As of 10:59 AM (Bangkok time) on Tuesday, the share price of Hong Kong-listed Pop Mart International Group Limited slumped by 5.20% to HK$189.50.
The prices of POPMART80 DR by KTB and POPMART23 DR by INVX in the Thai stock market also exhibited a downward trend during the morning session, sliding 3.75% and 5.61%, respectively.
This follows rising concerns over waning demand for the company’s flagship Labubu brand. Chinese media noted a significant drop in secondary market prices for the “Labubu The Monsters Have a Seat Vinyl Plush Series,” with averages falling from RMB1,478 to RMB632, and some items falling below their original price.
While the fourth-generation mini Labubu initially sold out and saw prices surge on second-hand markets, those prices soon retreated, with the hidden version dropping from RMB800 to RMB264 by month-end.
Shares of Pop Mart have reflected investor doubts about the company’s sustainability, with the downturn also following disappointing U.S. Black Friday results, drawing parallels to the 1990s Beanie Babies bubble.
Growth in North America slowed notably, with YipitData reporting a sequential decline to 424% as of December 6, which showed a more than half shortfall compared to the period ended September. S&P Global data showed short interest in Pop Mart tripled since November, reaching its highest level since August 2023.
Analysts express skepticism about the longevity of Labubu’s popularity and whether Pop Mart can maintain high growth next year. A sharp selloff in early December wiped out nearly 14% of market value over two days, bringing total losses since August to about $24 billion.
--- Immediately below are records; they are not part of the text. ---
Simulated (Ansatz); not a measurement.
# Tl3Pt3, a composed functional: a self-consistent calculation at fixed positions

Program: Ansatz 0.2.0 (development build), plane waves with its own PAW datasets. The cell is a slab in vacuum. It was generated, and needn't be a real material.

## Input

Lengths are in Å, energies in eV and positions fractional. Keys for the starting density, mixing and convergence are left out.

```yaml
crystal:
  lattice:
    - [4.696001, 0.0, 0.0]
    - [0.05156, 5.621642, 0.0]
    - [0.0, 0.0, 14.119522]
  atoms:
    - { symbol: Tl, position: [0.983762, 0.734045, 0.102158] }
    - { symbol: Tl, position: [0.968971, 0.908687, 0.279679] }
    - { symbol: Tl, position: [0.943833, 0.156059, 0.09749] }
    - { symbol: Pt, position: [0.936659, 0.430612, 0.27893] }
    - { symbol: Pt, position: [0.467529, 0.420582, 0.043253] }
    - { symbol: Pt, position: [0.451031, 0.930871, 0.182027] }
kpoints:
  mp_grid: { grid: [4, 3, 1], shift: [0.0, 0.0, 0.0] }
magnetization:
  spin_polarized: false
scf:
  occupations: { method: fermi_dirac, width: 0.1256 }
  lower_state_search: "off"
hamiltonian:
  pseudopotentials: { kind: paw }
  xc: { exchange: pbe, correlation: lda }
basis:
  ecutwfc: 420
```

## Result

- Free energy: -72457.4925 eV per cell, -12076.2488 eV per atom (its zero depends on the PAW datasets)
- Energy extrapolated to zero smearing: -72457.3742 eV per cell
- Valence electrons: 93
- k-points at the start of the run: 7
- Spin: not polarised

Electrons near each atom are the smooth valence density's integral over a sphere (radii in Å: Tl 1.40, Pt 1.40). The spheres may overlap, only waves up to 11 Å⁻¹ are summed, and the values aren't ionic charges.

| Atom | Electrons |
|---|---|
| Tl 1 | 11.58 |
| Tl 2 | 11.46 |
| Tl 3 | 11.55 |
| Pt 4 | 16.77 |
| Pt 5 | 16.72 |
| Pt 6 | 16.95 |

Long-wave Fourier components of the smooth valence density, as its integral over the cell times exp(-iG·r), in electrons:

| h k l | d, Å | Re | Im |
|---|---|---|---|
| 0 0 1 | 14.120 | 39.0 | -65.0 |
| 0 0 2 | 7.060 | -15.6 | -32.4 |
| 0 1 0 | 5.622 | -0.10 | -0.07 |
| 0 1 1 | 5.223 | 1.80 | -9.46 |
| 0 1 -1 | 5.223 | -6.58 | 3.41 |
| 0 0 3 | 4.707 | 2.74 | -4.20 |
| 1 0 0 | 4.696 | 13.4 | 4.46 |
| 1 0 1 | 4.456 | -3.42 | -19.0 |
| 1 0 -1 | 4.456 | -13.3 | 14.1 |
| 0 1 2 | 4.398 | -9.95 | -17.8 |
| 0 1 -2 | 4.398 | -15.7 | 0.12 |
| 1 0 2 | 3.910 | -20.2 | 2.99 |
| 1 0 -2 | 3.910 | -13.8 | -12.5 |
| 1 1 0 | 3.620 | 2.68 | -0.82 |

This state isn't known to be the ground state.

A Pop Mart spokesperson, however, noted that the company operates 60 U.S. stores and 100 roboshop kiosks, and plans to double these figures next year.
Despite current market sentiment, Pop Mart posted first-half 2025 revenue of 13.9 billion yuan, over five times its 2020 sales, with international growth cited as a primary driver. Quarterly sales through September grew by up to 250%.
The company is diversifying into entertainment, opening the Pop Land theme park in Beijing, planning a Labubu movie with Sony Pictures, developing an animated series, and launching the POPOP jewellery brand.
Nevertheless, Xiadong Bao, fund manager at Edmond de Rothschild Asset Management, sees the main issue as the potential decline in momentum for Labubu and Pop Mart’s leading intellectual properties. If sales of Labubu weaken, the company’s other character lines may not be able to offset the shortfall or sustain the strong growth that had previously supported Pop Mart’s valuation.